Easter 2019 Diary: Sense of Sacrifice
It’s really hard to believe that Christ was truly resurrected. It’s much easier to make alternate explanations—that He never died in the first place, that eyewitnesses were lying, that records have been falsely modified since then. Yet, even these explanations are not free from assumption.
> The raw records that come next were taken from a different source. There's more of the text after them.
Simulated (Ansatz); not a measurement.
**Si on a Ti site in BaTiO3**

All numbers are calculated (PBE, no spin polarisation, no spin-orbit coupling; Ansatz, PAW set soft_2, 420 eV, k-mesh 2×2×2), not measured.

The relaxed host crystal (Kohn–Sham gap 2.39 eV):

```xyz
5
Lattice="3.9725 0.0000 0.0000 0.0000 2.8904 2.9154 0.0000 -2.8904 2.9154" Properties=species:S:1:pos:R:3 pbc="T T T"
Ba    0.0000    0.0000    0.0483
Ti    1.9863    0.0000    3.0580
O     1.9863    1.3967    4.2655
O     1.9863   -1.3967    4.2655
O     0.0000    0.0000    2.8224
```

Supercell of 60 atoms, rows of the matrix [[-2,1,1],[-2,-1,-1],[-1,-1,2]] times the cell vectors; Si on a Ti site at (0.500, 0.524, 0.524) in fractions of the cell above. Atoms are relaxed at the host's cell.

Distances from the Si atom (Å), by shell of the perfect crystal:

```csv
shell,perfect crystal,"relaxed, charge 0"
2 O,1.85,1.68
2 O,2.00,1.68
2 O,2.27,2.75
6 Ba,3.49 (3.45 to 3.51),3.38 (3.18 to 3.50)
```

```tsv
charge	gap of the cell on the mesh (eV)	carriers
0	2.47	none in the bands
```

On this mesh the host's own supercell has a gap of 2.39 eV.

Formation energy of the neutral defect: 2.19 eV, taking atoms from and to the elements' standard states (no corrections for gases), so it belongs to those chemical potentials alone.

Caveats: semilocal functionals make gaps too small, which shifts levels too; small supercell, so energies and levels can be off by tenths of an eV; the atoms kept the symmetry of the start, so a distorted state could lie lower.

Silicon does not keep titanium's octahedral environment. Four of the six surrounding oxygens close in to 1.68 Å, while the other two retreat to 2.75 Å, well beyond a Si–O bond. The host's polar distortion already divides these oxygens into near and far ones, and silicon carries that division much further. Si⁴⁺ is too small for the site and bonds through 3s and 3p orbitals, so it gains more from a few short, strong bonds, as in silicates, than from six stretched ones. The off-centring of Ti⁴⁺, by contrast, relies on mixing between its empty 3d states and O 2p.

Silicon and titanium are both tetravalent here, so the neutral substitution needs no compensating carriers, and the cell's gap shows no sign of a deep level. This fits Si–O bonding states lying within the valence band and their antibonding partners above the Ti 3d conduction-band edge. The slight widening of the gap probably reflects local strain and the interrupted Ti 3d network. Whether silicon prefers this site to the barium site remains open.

When thinking about the intersection of touch and Easter, my mind immediately goes to “Doubting” Thomas. He had assumptions about the validity of Christ’s resurrection—just like many do today. But, instead of simply being content with his preconceived notions, he sought to challenge them. He reached out and touched the holes in Jesus’ hands, the gash in His side; he wanted to feel and know for himself.1
I think that that’s still the mission set out for us today. We must be willing to challenge our prior thoughts, to reach out and touch for ourselves.
– Carley Eschliman, ’20
I celebrate Easter, or rather, the resurrection of Jesus, each time I take communion. In the Hebrew tradition, the words, “Take this and eat. This is my body broken for you,” are actually used in proposals. As I take the bread and eat, of course I am reminded that Jesus’ body was broken so that I may die to sin, and raised so that I may live real life in Him. However, I am also reminded that I belong to Him and live for Him. “The life I now live, I live by faith in the Son of God who loves me and gave Himself for me.”2
– Sarah Castor, ’21
In addition to church services, visiting family, and extravagant feasts, my childhood Easters were marked by a less traditional event: a five-foot-tall pile of leaf mulch dumped on our driveway. It didn’t look like much, but passing by the pile I’d smell the rich, earthy odor of last September’s leaves and know that it was ready to nourish our growing plants. Once it arrived, my whole family would pitch in to spread it around our trees and on our flowerbeds, and its characteristic scent would stay in my nostrils for weeks.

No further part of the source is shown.